Byte Order Mark (BOM) and Encoding Markers in Unicode
Understand the Byte Order Mark (U+FEFF), its role in UTF-8/UTF-16/UTF-32 detection, its 3-byte UTF-8 representation, and how to identify and handle it in files.
Detailed Explanation
Byte Order Mark (BOM)
The Byte Order Mark (BOM) is the Unicode character U+FEFF placed at the beginning of a text file to indicate its encoding and byte order. While useful for encoding detection, it frequently causes issues in data processing.
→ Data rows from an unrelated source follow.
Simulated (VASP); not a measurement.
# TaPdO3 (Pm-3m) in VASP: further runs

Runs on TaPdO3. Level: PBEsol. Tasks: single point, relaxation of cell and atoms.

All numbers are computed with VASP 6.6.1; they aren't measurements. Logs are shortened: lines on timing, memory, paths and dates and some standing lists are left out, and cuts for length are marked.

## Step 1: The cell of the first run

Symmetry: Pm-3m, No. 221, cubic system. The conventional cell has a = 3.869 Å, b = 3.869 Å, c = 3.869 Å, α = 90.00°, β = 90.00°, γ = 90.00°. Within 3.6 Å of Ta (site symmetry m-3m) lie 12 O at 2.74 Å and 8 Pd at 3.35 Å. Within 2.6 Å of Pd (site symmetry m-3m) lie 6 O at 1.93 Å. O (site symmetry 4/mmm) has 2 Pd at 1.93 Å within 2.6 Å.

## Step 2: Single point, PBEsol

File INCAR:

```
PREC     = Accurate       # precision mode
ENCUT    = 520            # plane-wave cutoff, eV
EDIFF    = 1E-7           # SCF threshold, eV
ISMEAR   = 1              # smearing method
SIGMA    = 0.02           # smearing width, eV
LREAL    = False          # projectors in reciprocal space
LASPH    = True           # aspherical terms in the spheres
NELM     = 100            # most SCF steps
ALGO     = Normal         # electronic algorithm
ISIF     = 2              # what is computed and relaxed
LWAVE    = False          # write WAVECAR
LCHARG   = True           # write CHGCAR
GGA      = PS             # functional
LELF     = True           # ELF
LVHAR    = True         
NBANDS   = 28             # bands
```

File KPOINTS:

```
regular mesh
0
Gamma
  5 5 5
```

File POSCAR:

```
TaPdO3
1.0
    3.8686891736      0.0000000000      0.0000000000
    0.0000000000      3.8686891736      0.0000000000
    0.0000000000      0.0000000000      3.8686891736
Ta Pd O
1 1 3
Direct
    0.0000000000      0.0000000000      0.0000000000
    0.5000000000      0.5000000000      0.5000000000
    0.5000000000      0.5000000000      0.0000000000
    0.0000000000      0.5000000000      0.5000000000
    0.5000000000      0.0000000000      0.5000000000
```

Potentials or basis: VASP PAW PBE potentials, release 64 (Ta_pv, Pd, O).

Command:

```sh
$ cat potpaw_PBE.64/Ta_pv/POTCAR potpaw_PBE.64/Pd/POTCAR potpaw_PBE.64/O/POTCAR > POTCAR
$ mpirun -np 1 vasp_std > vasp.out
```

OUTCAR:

BOM in Different Encodings
| Encoding | BOM Bytes | Byte Order |
|---|---|---|
| UTF-8 | EF BB BF | N/A (UTF-8 has no byte order issue) |
| UTF-16 BE | FE FF | Big-endian |
| UTF-16 LE | FF FE | Little-endian |
| UTF-32 BE | 00 00 FE FF | Big-endian |
| UTF-32 LE | FF FE 00 00 | Little-endian |
UTF-8 BOM
The UTF-8 BOM (EF BB BF) is technically unnecessary because UTF-8 does not have byte order ambiguity. However, some applications (notably Windows Notepad and Excel) add it to UTF-8 files. This 3-byte sequence at the start of a file can cause problems:
- Shell scripts: A BOM before
#!/bin/bashbreaks the shebang - JSON/YAML parsing: Some parsers reject files starting with BOM
- CSV imports: The BOM may appear as a garbage character in the first field
- HTTP responses: BOM before HTML can trigger quirks mode
- Concatenation: Concatenating BOM-prefixed files puts BOM in the middle
Detection with the Unicode Inspector
Paste suspicious text into the Unicode Inspector. If a BOM is present, you will see U+FEFF as the first character with the name "BYTE ORDER MARK" and category "Other". Its 3-byte UTF-8 encoding (EF BB BF) is clearly displayed.
Historical Note
U+FEFF originally served a dual purpose: as a BOM at file start and as ZERO WIDTH NO-BREAK SPACE (ZWNBSP) within text. Unicode 3.2 deprecated the ZWNBSP use and introduced U+2060 (WORD JOINER) as its replacement. When U+FEFF appears anywhere other than the beginning of a file, it should be treated as a legacy ZWNBSP.
Removing the BOM
In most programming languages, stripping the BOM is straightforward:
- JavaScript:
text.replace(/^\uFEFF/, '') - Python: Open with
encoding='utf-8-sig' - Command line:
sed '1s/^\xEF\xBB\xBF//' file.txt
Use Case
Use this when debugging file parsing errors caused by invisible BOM characters, investigating why CSV or JSON files fail to parse despite appearing correct, or verifying the encoding of files received from external systems.